The youth of the world

Cadernos da Juventude became a landmark in the cultural and political history of neo-realism even though they were not read by the public, as the magazine was seized before leaving the printer and later destroyed in the courtyard of the Civil Government of Coimbra.

Joaquim Namorado noted the novelty brought by the publication: “it is in the preface to Cadernos da Juventude (...) that the coordinates of neo-realism are presented for the first time as a whole: the defense of a social art, rooted in national realities, that is realistic, anti-subjectivist, and anti-naturalist, whose ideological foundation would be modern rationalism”.

The supressed edition would, therefore, establish the programmatic identity of its authors, young university students moved by the desire to promote a culture in line with the idea of the future that motivated them and the mission that they felt was theirs, both of which went far beyond the explicit intention of Europeanization of the national mental life, as it was the expectation of a new city, one capable of instituting the satisfaction of great human designs, which characterized the demiurgical environment in which they moved.

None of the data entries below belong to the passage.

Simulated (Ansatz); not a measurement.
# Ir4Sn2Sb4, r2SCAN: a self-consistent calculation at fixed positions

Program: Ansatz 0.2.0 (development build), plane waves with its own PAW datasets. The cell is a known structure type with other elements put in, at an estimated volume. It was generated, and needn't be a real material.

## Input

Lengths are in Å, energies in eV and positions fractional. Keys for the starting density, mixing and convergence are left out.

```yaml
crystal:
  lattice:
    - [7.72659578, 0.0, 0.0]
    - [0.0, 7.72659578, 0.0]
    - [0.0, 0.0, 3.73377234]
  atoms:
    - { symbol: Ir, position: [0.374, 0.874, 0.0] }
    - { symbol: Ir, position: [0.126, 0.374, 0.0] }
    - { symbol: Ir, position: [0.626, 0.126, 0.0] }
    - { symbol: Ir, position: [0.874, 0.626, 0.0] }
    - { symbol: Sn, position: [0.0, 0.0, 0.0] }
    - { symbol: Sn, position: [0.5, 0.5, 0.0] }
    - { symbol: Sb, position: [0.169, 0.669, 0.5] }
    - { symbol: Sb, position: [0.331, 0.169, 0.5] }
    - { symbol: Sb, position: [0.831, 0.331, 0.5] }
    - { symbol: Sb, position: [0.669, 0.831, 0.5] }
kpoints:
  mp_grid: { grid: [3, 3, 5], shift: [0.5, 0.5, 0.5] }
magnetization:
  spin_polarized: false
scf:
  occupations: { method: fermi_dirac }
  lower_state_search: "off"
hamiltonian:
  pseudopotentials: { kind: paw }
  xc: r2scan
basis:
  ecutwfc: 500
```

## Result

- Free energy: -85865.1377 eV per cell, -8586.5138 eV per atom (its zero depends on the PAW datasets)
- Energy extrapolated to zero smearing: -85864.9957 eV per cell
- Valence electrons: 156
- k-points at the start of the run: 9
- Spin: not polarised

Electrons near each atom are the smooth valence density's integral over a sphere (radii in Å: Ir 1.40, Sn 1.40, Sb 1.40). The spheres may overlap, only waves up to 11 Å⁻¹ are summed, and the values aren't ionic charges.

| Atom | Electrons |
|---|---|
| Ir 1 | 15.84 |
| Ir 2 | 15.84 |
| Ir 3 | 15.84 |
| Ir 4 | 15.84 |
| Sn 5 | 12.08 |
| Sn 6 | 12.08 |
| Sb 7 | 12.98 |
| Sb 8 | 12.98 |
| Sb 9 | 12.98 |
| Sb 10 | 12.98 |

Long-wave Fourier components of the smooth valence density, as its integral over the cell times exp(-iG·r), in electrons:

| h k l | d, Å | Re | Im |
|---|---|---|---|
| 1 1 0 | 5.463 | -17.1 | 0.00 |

Under this auspicious light, it seems legitimate to discern in the chosen title – a replica of Les Cahiers de la Jeunesse, which Paul Nizan and Luc Durtain directed since June 1937 – the pressing link that would unite Portuguese intellectuals under the age of thirty with the metaphorical youth of the world raised by the Russian Revolution of October 1917. It should, in fact, be pointed out that the bulletin of the Federation of Portuguese Communist Youths was given, shortly afterward, the same title.

In the published essay, novella, four poems, survey, and two drawings, we find the portrait of a cultural orientation that is sufficiently enlightened and confident to claim a place at the ideological debate, and in the Portuguese letters and arts during the decades that followed. Manuel Filipe argues in favour of the mission of the politically committed intellectual and against the men of culture who supported the autonomous and free use of the spirit. Frederico Alves denounces the misery and suffering of poor peasants. Joaquim Namorado sings the vigour of daily working and factory life. Manuel da Fonseca is moved by the suffering of those who sell their body. Mário Dionísio proclaims the desire to sacrifice himself for a greater purpose. Políbio Gomes dos Santos discusses different modes of human experience and consciousness. The response to the survey on “which ideas in embryology are of most interest to today's youth”, in which Abel Salazar criticizes vitalism, viewed as archaic and metaphysical, and supports neo-positivism and characterology, is laden with the aura of a tutelary figure from the previous generation who distinguished himself by combining civic intransigence and scientific diffusion, as well as expressions of social art.

Cadernos da Juventude also represented an early summary of the organic structuring of the neo-realist movement, not only because they were published in Coimbra, which remained the centre of the new generation’s periodical activity for several decades, but above all because they brought together, in the scarce nine pieces published, which include the drawings of António José Soares and Fernando Namora, a group of authors destined to become some of the movement’s major references, hailing also from Lisbon, Alentejo, and Porto.

Today, it is obvious that the seizure of the Cadernos was an inconsequential gesture, as is typical of those who presume to have the ability to deny others’ profound enthusiasms. Those who were momentarily deprived of the opportunity to read Namorado’s, Dionísio’s, or Políbio’s texts quickly came to find their writings in periodicals such as Sol Nascente, Altitude, O Diabo and, subsequently, Vértice, and soon had at their disposal the printed works of those who had seen the inaugural collective organ consumed by the flames set in the Civil Government, in the Alta of Coimbra, a building itself condemned, a few years later, to fire and ash.

The suppression of Cadernos da Juventude failed, even within the strict limits of its seizure. Some copies – one, two, or three, to existing versions – were removed from the police operation, namely the one that made its way to the Municipal Library of Coimbra, where Carlos Santarém de Andrade took the initiative, half a century later, to publish a facsimile edition in the same printing house and using similar paper.

In the shadowy censorial backstage, another original survived, belonging to the Serviços de Censura à Imprensa, kept in the archives of Palácio Foz.

It is this specimen, in a way unpublished, that we now present, with the comfort of those who exercise the mythical justice attributed to the act of writing History. In this case, the satisfaction of finally making the Cadernos da Juventude universally accessible.